Sunday, February 06, 2011

AUTOHAUS

Naugatuck, Connecticut

6 comments:

David said...

A lovely high-key picture.

I get to take snow pictures only occasionally, down her in SC, and I have discovered that getting the color of a snow picture right is harder than you might think. Last time it snowed, I set my white balance manually from a snow bank. It seemed to get me closer than my previous methods.

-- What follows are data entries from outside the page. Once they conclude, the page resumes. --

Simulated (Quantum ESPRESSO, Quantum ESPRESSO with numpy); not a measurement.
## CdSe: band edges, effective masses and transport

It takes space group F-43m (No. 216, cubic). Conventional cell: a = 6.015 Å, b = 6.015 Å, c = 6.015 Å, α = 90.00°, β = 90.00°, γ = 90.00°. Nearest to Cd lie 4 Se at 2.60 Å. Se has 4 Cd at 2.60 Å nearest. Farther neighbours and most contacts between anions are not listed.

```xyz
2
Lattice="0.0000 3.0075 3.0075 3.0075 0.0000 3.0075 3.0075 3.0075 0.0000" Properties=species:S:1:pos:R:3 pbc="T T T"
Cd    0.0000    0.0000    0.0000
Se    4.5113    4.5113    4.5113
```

Anyway, I like the shot. It would have looked good with a red SUV also.

Carl Weese said...

David, you're right, getting the color right can be tricky, and cameras' AWB is often fooled. I always shoot RAW and do a few captures of a WhiBal card now and then. But here's the trick--getting the white balance "correct" won't necessarily look right. The colors will be technically accurate, but "the look" will be a little too warm. If you (I'm talking about working on a RAW file in ACR) click on the snow with the eyedropper to get a neutral white balance, then click the Temperature slider and use the down-arrow to click it back several steps, a couple hundred degrees Kelvin, you'll see the right interpretation of what your eye/mind complex saw at the scene. It's not a formula, you've got to do it by eye on a calibrated monitor, but moving just a little to the cold side of "accurate" WB will give the right feel to the picture.

promenadeur said...

Surprising to read the german word "Autohaus" on the building…
And yes with the color of the snow it's not so easy.
Especially if there is a mix of sun and shadow on the snow.
Our weakness is the AWB in our brain, that prevented us seeing the true colors in what our brain defined as white.

Carl Weese said...

Martin, it's probably just pretension. It's a used car dealership in a pretty run-down area. Despite the popularity of VW, I think most Americans associate "German car" with the luxury brands--Mercedes, Porche, BMW. In a similar way, American firms often put on an affectation of "Frenchness" for food or fashion products.

Markus said...

Love the non-colors here - faded blue against the white of the snow, counterbalanced with a small amount of red. With a red SUV it would have been a different picture.

What I found as challenging as the white balance with snow images - Carl, moving a bit to the colder side from neutral is what I've experienced as successful, too - is the brightness you allocate to the snow. I found myself quite often tuning down the total brightness of the image to render the snow as interesting as I remember the whole scenery. More often than not my histogram turns out not to cover the full range up to the brightest whites, yet the images do work for me only then.

Carl Weese said...

Markus, good point. I think we visualize snow as white-white-white, but in fact we also want to see all sorts of textures and details in that white. In Zone System terms, we imagine snow to be Zone VIII or IX, but in fact have to print it at Zone VII or lower in order to describe all the detail and texture.